September 2, 2007

how repository display configurations can clash with oai harvesters

Filed under: Harvesting,Repositories — Neil Godfrey @ 3:14 am

The basic metadata supporting OAI harvesting is Simple Dublin Core. A data provider (repository) that intends to be compliant with the requirements of OAI harvesting will produce an unqualified DC datastream as a minimum requirement.

At least one repository solution, VTLS’s VITAL, is designed to use the simple DC data as the basis for the repository’s metadata splash page that contains the repository institution’s branding and is used to direct the user to the archived document that the user is requesting. (As far as I know at this point this is not an issue with open source repositories such as Eprints and Dspace.)

This means the repository is attempting to use a single datastream for two different purposes. That becomes a problem if the oai-dc data is constructed in a way that meets one purpose (e.g. the oai harvester), but that particular dc construct is not what we want for the other function (e.g. the portal display of the metadata page). That metadata display page with the link to the deposited document would be better linked to some other datastream — such as a MARC or MODS or VRA or anything OTHER than the OAI-DC data configuration.

This means that a repository manager must be very clear about exactly what it wants a service provider (SP) to display from its repository. For example, does one want the service provider to display the repository’s metadata splash page for each document, so that public users will be first directed to their metadata details for a particular record, where institutional branding also is prominent, and from there link to the full article or document? Or does one want to cut out one’s repository branding and descriptive metadata page and allow the SP to take a user directly to the article. What the SP will do will depend on how certain data is entered into the oai-dc datastream.

When an SP receives a request for a particular article in your repository, it will rely on the oai-dc record to “identify” that particular article. It thus looks for a dc.identifier value with a resolvable URI link.

This means that:

  1. If the URI value in a dc.identifier is the link to the repository’s metadata page, complete with the full descriptive metadata record of the article, institution’s branding, and link to the full text of the document, then the SP will direct users to this repository page.
  2. If, however, the URI value in the dc.identifier is the link directly to the article itself, possibly offline at, say, a publisher’s site, then the SP will bypass the repository metadata page and direct users directly to the article wherever it is located.
  3. If there are dc.identifier values that are non-resolvable text strings such as an ISSN the SP will ignore these for this purpose.

Normally a repository can and will be configured so that documents deposited into it will generate in the oai-dc a dc.identifier value that is a handle or link to the repository metadata page first. 

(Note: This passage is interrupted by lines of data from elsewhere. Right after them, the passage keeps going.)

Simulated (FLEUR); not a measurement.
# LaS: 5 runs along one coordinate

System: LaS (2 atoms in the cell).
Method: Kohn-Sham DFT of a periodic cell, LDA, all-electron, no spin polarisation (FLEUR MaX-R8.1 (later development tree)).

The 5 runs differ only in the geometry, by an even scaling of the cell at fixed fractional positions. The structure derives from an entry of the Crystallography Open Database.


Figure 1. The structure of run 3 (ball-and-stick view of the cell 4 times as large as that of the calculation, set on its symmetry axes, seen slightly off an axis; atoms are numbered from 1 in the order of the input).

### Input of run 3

But if the repository contains only a link to an offsite copy of the document, and if this is also entered into a dc.identifier field, the SP will direct users away from the repository to the off-site document. No problem, perhaps, for the self-effacing repository manager who wishes to serve the user more than the reputation of the institution supporting the repository, but not politically savvy if one of the very arguments presented to fund the repository in the first place was that it would increase the institution’s exposure to the world. That mediating branding page is normally pretty important.

There are two or three ways around this but each has drawbacks.

One can enter an offsite link to dc.relation instead of dc.identifier. This reserves the dc.identifier field for the repository default metadata page link — normally machine generated by the repository itself.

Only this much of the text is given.